Homework 5: Advanced C Programming

Due December 11, 1997

For this assignment, you will write the program ``Internet Bumbler'' which will be a ``barely functional'' Web browser. In order to accomplish this feat, you will make use of two ``canned'' packages. The first package is the ``curses'' package, which is a standard Unix package, originally developed for System V, that supports the creation of text-mode screen-oriented user interfaces. The second package you will use is a simple set of routines that I wrote to support the interpretation of Uniform Resource Locators (URLs), the sending of of HTTP requests to remote servers, and the interpretation of the resulting responses.

Background Information

HTML

Although the full HTML language specification is somewhat complicated, for this assignment you can take a very simple-minded point of view, which I will now describe.

An HTML file consists of three types of tokens:

whitespace
Whitespace tokens consist of sequences of whitespace characters, which are spaces (ASCII 0x20), tabs (ASCII 0x9), newlines (ASCII 0xA), carriage returns (ASCII 0xD), and form feeds (ASCII 0xE).

markup
Markup tokens start with a ``less than'' sign < and end with a matching ``greater than'' sign >. The general form of what is in between is as follows: < TAG ATTR1=VALUE1 ATTR2=VALUE2 ... > The TAG is an identifier that distinguishes different kinds of markup tokens. The identifiers ATTR1, ATTR2, ... name attributes to which the respective values VALUE1, VALUE2, ... are assigned. Values are strings, which may be enclosed either in single quotes or in double quotes, and which must be so enclosed if the value strings contain spaces. The set of attributes and values that may be present differs for each different HTML tag. Whitespace inside of markup tokens is ignored, except when it occurs between double quotes as part of a value string. HTML tags and attribute names are case-insensitive, so that, for example, <PRE> and <pre> mean the same thing.

text
Text tokens are any sequences of characters that are not whitespace tokens and are not markup tokens.

When a browser reads an HTML document, it formats the text to fit on the user's screen. The markup indicates the important structural elements of the document, which will generally influence the way in which the document is formatted. Markup never appears in the formatted output. Whitespace, including newlines, is also generally ignored by a browser, in the sense that any sequence of whitespace characters is regarded as equivalent to a single whitespace character, and is rendered as a space between words in the output. The only exception to this is when rendering ``preformatted'' text, which occurs betweeen markup tags <pre> and </pre>. In this case, spaces and newlines are output exactly as they appear in the document source.
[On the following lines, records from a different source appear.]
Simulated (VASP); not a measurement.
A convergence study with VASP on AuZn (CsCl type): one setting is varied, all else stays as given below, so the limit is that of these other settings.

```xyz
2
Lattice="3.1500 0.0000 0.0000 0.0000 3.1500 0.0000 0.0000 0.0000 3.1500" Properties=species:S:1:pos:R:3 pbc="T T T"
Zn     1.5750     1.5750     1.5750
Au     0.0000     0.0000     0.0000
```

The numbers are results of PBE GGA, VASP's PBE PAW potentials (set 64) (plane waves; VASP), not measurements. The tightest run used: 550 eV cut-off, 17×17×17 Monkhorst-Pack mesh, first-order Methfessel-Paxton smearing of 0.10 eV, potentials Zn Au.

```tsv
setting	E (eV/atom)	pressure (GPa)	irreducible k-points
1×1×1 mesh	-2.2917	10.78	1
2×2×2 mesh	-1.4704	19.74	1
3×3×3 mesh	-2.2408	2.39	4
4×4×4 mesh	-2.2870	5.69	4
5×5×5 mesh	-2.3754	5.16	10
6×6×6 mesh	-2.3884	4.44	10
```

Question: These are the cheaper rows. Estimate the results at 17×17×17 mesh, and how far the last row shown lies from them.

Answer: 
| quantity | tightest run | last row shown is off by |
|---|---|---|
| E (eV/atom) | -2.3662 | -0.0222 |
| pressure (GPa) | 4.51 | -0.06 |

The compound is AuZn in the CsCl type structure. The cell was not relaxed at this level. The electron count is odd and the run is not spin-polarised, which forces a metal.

One of the important features of HTML is that it is very easy for a browser to distinguish markup from text and whitespace, and a browser can simply ignore markup whose tags it does not understand. For this assignment, you only have to handle a very small number of tags. The only markup tag your browser absolutely must handle is:

<A HREF=url ...> ... anchor text ... </A>
This type of construction is called an anchor and it is used to identify a hypertext link in the document. An anchor starts with a markup token having tag ``A'' and it ends with a markup token having tag ``/A''. The ``HREF'' attribute has as its value the URL of the document to which the link points. Note that there might be other attributes besides the ``HREF'', and that the ``HREF'' need not appear first. The ``anchor text'', which occurs after the initial ``<A ...>'' markup token, and which continues up until the matching ``</A>'' markup token, would usually be highlighted by a browser to indicate the presence of a link.

For additional credit, and a better-looking display, you should also attempt to handle the following markup tags:

<H1> ... header text ... </H1>
This indicates a ``level 1'' section heading. The header text should be set off from the rest of the document and possibly highlighted. You may also wish to handle the tags ``<H2> ... </H2>'', ``<H3> ... </H3>'', etc. (up to <H6>) which indicate section headings of lesser importance.

<P>
This tag indicates the beginning of a paragraph, and would usually cause a blank line to be inserted in the output.

<BR>
This tag indicates a line break, and it would usually cause the current line of output to end and a new line to start. If this tag occurs at the beginning of a line of output, a blank line will result.

<PRE> ... preformatted text ...</PRE>
The ``preformatted text'' is output without attempting to fill lines to match the width of the display device. Spaces and newlines are output exactly as they appear in the document source. Markup within the preformatted region is still interpreted as usual.

HTTP

HTTP (HyperText Transport Protocol) is the protocol that is used to transfer documents over the World Wide Web. Again, the official specification is very technical, but you don't really have to know anything much about it for this assignment. I have programmed for you a basic set of routines for interpreting URLs, making HTTP connections over the network, sending HTTP requests, and interpreting the responses to such requests. My code consists of the files http.h, and http.c, located in this directory. The header file http.h contains comments telling you how to use the package. I have also provided a demonstration program, ``retrieve'', which illustrates how to use the package. This program takes a single URL as a command-line argument, retrieves the document using HTTP, and prints out various components of the response, including the document body. The source to this program is in retrieve.c. There is also a Makefile for building the demonstration program.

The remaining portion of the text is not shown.